Reliving the Past: ‘The Hangover’ Franchise
Can one movie make a franchise a franchise? Is that even a question? The answer is obviously “yes” because financial success is the number one priority in Hollywood. It helps when the film is actually good, but it’s not necessary. Hey guys, look, Grown-Ups is getting a sequel!
In the case of The Hangover franchise, one legitimately funny film, which yes amounted to a lot of money (almost $500 million), can catapult a film into a franchise. Although the sequel ultimately made more money, it was the first movie that started things off.
In front of The Hangover: Part III this weekend, I’ve compiled a cumulative review of the franchise. A review of the third film will be up after its release.
2009’s The Hangover seemed to come out of nowhere. Today, in retrospect, it seems obvious it would be a hit. Director Todd Phillips had previously directed plenty of movies, but he hadn’t landed a real winner. I’d argue Old School was a winner, but it certainly isn’t one of the greatest modern comedies.
The real reason The Hangover became a franchise-starter was because of Zach Galifianakis. Even Bradley Cooper, an A-lister now, wasn’t a household name. Galifianakis, though, was the real highlight of the film, lending a seriously hilarious hand to a truly uniquely funny character. Alan is a now famous character most people could point out (if for some reason that was a thing).
Who is Alan, though? At the beginning of The Hangover, he is the soon-to-be brother-in-law of Doug (Justin Bartha). Doug’s friends, Stu (Ed Helms) and Phil (Cooper), let Alan tag-along as they throw Doug a bachelor party in Las Vegas.

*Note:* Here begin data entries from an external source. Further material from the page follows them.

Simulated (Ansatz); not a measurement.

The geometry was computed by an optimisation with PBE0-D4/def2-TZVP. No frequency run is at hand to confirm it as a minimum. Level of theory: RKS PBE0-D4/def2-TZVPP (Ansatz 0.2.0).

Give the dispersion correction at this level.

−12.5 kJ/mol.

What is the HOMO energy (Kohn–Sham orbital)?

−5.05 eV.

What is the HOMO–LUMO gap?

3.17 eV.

The film cuts to the ensuing hangover…
When the “wolfpack” (what they call themselves) loses Doug throughout the night, the plot becomes them trying to find him in time for the wedding.
As it might sound, the slow revelation of exactly what happened over the crazy night is truly hilarious. The R-rated humor certainly isn’t for everyone – I’d be surprised if any movie was truly for everyone – but it’s certainly funnier than a majority of movies.
Again, the real reason The Hangover had staying power was because of Galifianakis. Alan single-handedly carried the film with his social awkwardness and memorable one-liners. If he wasn’t enough, the legitimately Rated-R photos probably had you rolling in laughter…or groaning in disgust.
Historically speaking, there aren’t a lot of great sequels out there. While some movies radicalize the formula and deter audiences, others, like 2011’s The Hangover: Part II, just recycle it completely. Personally, I think this is the worst form of sequel because it’s not only uncreative, but it seems like a major cash-grab.
Plot-wise, Part II switches the groom – instead of Doug, it’s Stu – and location – instead of Vegas, it’s Thailand. After another crazy night, it again cuts to a hangover morning. Stu’s soon-to-be brother-in-law Teddy (Mason Lee) is the one missing. Now the “wolfpack” has to search for him (instead of Doug) before the wedding.
Besides the plot structure, the similarities between the first and second movie are almost endless. Off the top of my head, there are at least fifteen direct (or slightly indirect) similarities. There is a big difference between winking or nodding at the audience and completely reusing the plot. From Stu’s likeness to strippers (albeit much different ones) to Leslie’s (Ken Jeong) penis, the story is pretty much the same.
Sure, there still are plenty of laughs to have. However, much like a blacked-out haze, The Hangover: Part II is not really worth remembering. Stu himself has plenty of character development – if you think about it, he has shown the most growth in both movies – but it’s too little, too late.
So, can one movie make a franchise? If it had stopped after two movies (hardly a franchise), I’d emphatically say “no.” While The Hangover is genuinely hilarious, the same cannot be said about something that completely imitates the original.
This hinges the success of The Hangover franchise on Part III, which releases starting this weekend!